Augie Dubbins, now a teenager, meets back up with Poe after receiving word of Virginia’s death. A letter from Alfred Brunrichter, a prominent scientist & doctor of Pittsburgh, invites Poe to the city for a few readings and, as a plus, the fawning admiration of the local literary society. The pair accept & travel to the city, only to find themselves tangled in another mystery–young girls from the area have been disappearing without a trace from the busy streets. Both our protagonists try to solve the crime: Augie to help propel himself into a career as a journalist, Poe to reclaim his status as the father of the detective novel. But the relationship between the two has altered over the past seven years, causing plenty of arguments and misunderstandings.
DH is an ok sequel but doesn’t totally live up to On Night’s Shore: A Novel. There is so much going on here, so many feints & clues that I actually thought the real mystery was much more complex than it turned out to be. A lengthy conversation on cannibalism must mean that there’s some really gory stuff coming up, right? No. The luxurious overindulgence of glass objects in the doctor’s house in a city known for its iron works must mean there’s some connection to his smithy & the bodies that disappear without a trace, right? No. The wild intoxicated parties that happen in a house full of spyholes must mean some seriously fucked-up libertine is behind all of this, right?! No. Oooooo-kay? While all the above details set up an atmosphere ripe for a character like Poe to fall into a literal landscape of his imagination, nothing really pays off plot-wise, but gives readers some thought as to what could have been.
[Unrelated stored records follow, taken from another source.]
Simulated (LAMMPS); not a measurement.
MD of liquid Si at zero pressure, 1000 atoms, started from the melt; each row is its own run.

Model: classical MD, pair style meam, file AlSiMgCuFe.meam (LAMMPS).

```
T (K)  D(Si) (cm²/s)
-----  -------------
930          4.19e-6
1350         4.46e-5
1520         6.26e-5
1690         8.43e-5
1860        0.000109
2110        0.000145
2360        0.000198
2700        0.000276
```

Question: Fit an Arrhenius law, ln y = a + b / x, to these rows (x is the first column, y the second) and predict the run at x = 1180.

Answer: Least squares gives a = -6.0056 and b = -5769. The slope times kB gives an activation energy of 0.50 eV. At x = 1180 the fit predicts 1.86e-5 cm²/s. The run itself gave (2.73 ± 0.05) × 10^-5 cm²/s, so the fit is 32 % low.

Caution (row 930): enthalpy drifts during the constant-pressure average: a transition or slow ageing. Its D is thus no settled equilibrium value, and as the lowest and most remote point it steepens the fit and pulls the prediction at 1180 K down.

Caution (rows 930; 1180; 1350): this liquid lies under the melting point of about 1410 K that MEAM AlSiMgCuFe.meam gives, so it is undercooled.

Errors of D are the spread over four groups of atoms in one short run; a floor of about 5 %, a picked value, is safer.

On top of the mystery though is the strained relationship between Augie & Poe, which Silvis captures well. The conflicting motives of compassion & disgust that define their interactions underlines the teenager-parent relationship that the two fall into. I also enjoyed Augie’s determination to remake himself into someone else; his drive reflects the timeless bold youthfulness that we Americans seem to idolize in the arts. From his name change to his attraction to journalism to his wish to run off to Mexico despite the peril all recall writers like Stephen Crane, Jack London & Ernest Hemingway. Silvis may have used these writers as a model but he is able to gesture to them while still keeping Augie’s characterization intact. One flaw though is that Augie is retelling this story as an older man & often interjects laments about how impetuous he was or how he misunderstood something. These statements grow tiresome & seem to be added to patch some of the more threadbare story moments.
A brisk read & entertaining enough for those who want to revisit Silvis’s take on Poe. But this story is more for the completists than anyone coming to the novel without knowing the previous book.